Since 1903, Johanna Müller-Hermann has appeared regularly as a composer, many of her works have been positively reviewed and praised for their colourful, modern harmony. Apart from opera there is no relevant musical genre that is not represented in her oeuvre. The musical estate is part of the music collection of the Austrian National Library.

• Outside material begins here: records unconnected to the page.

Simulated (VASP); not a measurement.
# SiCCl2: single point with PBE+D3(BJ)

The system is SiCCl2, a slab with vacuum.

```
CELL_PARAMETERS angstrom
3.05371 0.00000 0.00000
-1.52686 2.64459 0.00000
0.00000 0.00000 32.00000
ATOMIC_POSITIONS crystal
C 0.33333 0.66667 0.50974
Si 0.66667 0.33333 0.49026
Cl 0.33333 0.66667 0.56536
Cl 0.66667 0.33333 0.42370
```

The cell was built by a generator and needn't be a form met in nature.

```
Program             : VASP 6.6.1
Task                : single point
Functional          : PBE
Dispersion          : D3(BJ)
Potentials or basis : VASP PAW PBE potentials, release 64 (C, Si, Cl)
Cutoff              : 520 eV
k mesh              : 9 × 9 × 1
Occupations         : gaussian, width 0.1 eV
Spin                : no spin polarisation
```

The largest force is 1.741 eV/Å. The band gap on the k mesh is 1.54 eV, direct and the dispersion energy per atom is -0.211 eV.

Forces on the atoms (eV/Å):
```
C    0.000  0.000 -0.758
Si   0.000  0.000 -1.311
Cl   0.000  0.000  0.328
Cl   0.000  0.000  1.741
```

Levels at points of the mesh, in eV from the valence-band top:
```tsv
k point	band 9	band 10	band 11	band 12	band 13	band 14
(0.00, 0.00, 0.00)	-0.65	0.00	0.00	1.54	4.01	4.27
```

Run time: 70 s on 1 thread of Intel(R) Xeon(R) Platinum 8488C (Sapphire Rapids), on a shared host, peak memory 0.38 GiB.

Stefan Mendl’s thoughts on the work
Johanna Müller-Hermann, born in Vienna in 1868, where she died in 1941, was a student of Alexander Zemlinsky and Franz Schmidt. She was also greatly influenced by the Czech composer Josef Bohuslav Foerster, with whom she studied music theory and, as his successor, taught at the New Vienna Conservatory between 1918 and 1932. Her Seven Songs op.1 were published in 1903 and her Sonata for Violin and Piano op.5 was published by Doblinger in 1905. The premiere took place on November 4, 1905, and was very positively reviewed when it was performed again in 1908 in the Ehrbar-Saal in the Neues Wiener Tagblatt.
The four-movement sonata was written entirely under the influence of Brahms’ chamber music. Nevertheless, the composer finds completely independent and wonderful solutions, such as in the particularly successful scherzo, which after the trio part features a “fugato” before the “da capo”, or in the wonderful finale, which begins with a small violin cadenza and then harks back to the wonderfully vocal-like main theme, initially introduced by the piano.
This piece is a work that deserves its place even among the masterpiece-rich genre of sonatas for violin and piano.